Grand unified theory of how social media ought to work

In the TFOS intro post (We need better tools for online speech) I mentioned my “unbundling social media” idea which is that:

  1. you can conceptually split up social media into four main functions: reading/“consuming”, publishing, discussion, and aggregation.
  2. these four functions should be interchangeable between platforms/tools.

to give one example, if you publish a post on site A, someone should be able to read it on site B just as if the post had been published on site B.

One of the biggest things I’m working on is trying to flesh out and refine this model so that I can build services which adhere to it and convince others to do the same. I’ll use this thread as a place to write my evolving ideas on this area.

Lately I’ve been thinking a lot about how discussion communities should fit into this. Relatedly, I’ve also been wondering how he fit Twitter into this model. (The model doesn’t have to fit everything–the goal is to be useful, not 100% correct–but still).

one approach to decentralized discussion would be to treat discussion comments/posts just like regular blog posts: host them on your own domain/some hosting service, and then layer reply notifications and such on top.

I think this is unnecessary. I think it’s better to separate posts into primarily “broadcast” posts, which fall under my “publishing” category, and discussion posts. I think it makes sense for discussion posts to be tied to a particular location/community/piece of software.

that’s vague; so to give an example: I think it’s fine to have a community on a particular service like Slack, Discord, Discourse, etc, and require that people in the community use that service. I don’t think there needs to be some kind of discussion protocol so that e.g. you could have a single community where some people members are using slack and some are using discord; with the slack people never even needing to create a discord account and vice-versa.

But still, there are some ways in which it would be nice to have discussion communities interoperate with the other services in my model (reading, publishing, aggregation). so my question is: what are those ways?

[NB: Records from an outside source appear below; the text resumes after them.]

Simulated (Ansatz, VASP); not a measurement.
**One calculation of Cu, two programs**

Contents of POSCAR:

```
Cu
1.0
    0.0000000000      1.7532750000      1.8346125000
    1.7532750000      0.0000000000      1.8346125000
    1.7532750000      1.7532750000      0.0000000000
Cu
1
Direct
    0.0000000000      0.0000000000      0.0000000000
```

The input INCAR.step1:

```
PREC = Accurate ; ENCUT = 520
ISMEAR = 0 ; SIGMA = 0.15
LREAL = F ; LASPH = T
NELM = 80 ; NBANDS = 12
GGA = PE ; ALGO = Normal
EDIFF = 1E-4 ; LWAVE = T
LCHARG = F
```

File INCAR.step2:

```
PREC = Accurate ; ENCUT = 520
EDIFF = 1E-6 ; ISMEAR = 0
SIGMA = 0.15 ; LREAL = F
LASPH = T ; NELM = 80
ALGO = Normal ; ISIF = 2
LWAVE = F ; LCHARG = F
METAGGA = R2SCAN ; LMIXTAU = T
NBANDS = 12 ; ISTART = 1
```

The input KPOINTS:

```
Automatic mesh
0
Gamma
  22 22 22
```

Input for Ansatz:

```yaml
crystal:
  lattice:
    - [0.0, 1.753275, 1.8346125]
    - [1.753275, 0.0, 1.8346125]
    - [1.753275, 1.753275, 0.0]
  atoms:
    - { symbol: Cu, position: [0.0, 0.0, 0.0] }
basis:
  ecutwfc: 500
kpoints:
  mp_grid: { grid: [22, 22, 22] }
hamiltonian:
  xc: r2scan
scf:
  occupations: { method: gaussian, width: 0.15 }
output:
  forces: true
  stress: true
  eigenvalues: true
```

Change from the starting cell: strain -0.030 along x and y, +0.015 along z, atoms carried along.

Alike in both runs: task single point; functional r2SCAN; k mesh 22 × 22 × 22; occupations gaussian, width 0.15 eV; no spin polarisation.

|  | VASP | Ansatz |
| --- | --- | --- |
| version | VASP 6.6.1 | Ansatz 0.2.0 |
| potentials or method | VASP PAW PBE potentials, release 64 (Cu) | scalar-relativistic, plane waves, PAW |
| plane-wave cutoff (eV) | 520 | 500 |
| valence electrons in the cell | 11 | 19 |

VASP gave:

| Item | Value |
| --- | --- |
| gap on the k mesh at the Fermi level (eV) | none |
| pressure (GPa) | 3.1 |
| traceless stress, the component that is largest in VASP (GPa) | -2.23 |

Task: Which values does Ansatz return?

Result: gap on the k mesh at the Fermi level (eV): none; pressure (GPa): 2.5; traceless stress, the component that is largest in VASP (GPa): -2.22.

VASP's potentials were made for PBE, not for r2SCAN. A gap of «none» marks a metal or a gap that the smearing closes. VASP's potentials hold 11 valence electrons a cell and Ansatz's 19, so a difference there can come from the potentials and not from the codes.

(actually, figuring that out for all the services–figuring out which functions should happen within services, and which should happen via multiple services working together–is pretty much the whole point of this thread. but lately I’ve been particularly thinking about it in regard to discussion services)

and again, the other big question is, does Twitter fit into this model? I’ve been mainly thinking of discussion communities as relatively small, focused communities, like slack, discord and so on. under this model, do you treat “Twitter” as a single, giant discussion community? or do you just leave it out of the model? again, not every facet of online communication needs to fit in this model; rather the idea is simply “going forward, the model is a useful tool for designing new services”.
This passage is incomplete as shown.